Fast forward nearly a decade and Klemanskiene found herself in a situation where she was being assessed for jobs based on the fact that she only had one hand. “I felt disappointed because I really wanted to do something and I knew I could. I’m a hard worker and I like to work, to help people and to earn money. I didn’t want to be sitting at home waiting for my husband to come back, that’s not me.”

Klemanskiene eventually approached the Fás training and employment authority who helped her apply for a course at Maynooth University. From there she applied for work experience at two separate offices. At the first office she found staff were too busy to help the new employee and struggled to understand the system. Fortunately the second work placement at an estate agent’s office in Celbridge was totally different.

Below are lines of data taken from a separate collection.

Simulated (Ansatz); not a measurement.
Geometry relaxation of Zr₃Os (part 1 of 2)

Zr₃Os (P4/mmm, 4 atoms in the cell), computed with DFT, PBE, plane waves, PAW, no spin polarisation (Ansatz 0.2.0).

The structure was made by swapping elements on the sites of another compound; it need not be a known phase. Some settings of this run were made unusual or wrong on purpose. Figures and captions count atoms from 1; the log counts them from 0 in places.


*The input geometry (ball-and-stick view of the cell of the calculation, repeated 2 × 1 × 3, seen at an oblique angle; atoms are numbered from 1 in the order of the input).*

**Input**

“When I started the job the girls in the office were brilliant. They were friendly and kind and willing to help. The people around me helped me to believe in myself.”

After completing her work experience Klemanskiene was offered a job and nearly seven years on, she is still working at Team Lorraine Mulligan estate agents. “At first I was worried about my English and was afraid to answer the phones. But Lorraine tells me I’m brilliant. I’m so grateful that she gave me the opportunity to show I could work. She’s also so understanding. If the kids are sick she will say children are the priority, you do what you need to do. The ladies in that office, Siobhán and Shirley, they helped me with my fears and I will thank them all my life for that.”

“When I was younger I thought office work was boring and I would never do it. But I’m happy with what I’m doing. I’d also like to learn something new to build my career and feel more confident.”

Klemanskiene now has two sons aged 11 and four. She speaks Russian, her native language, at home with the family but sometimes feels bad that her children don’t speak Lithuanian. “I feel a bit guilty because they can’t speak proper Lithuanian. I can speak Lithuanian but it’s Russian with the boys because my family are Russian speaking.”

The family recently travelled back to Lithuania following the death of Klemanskiene’s father. “It’s sad because of the distance with family. Even with all the technology we’re not meeting each other, we don’t have the close relationship we could have if we lived in the same city. When we moved here I didn’t miss my parents too much. But now I’m older and my dad is not here anymore, I feel I do miss them.”

“I don’t think of Lithuania as my home anymore, I don’t have that feeling. I’m happy here, my life is here now.”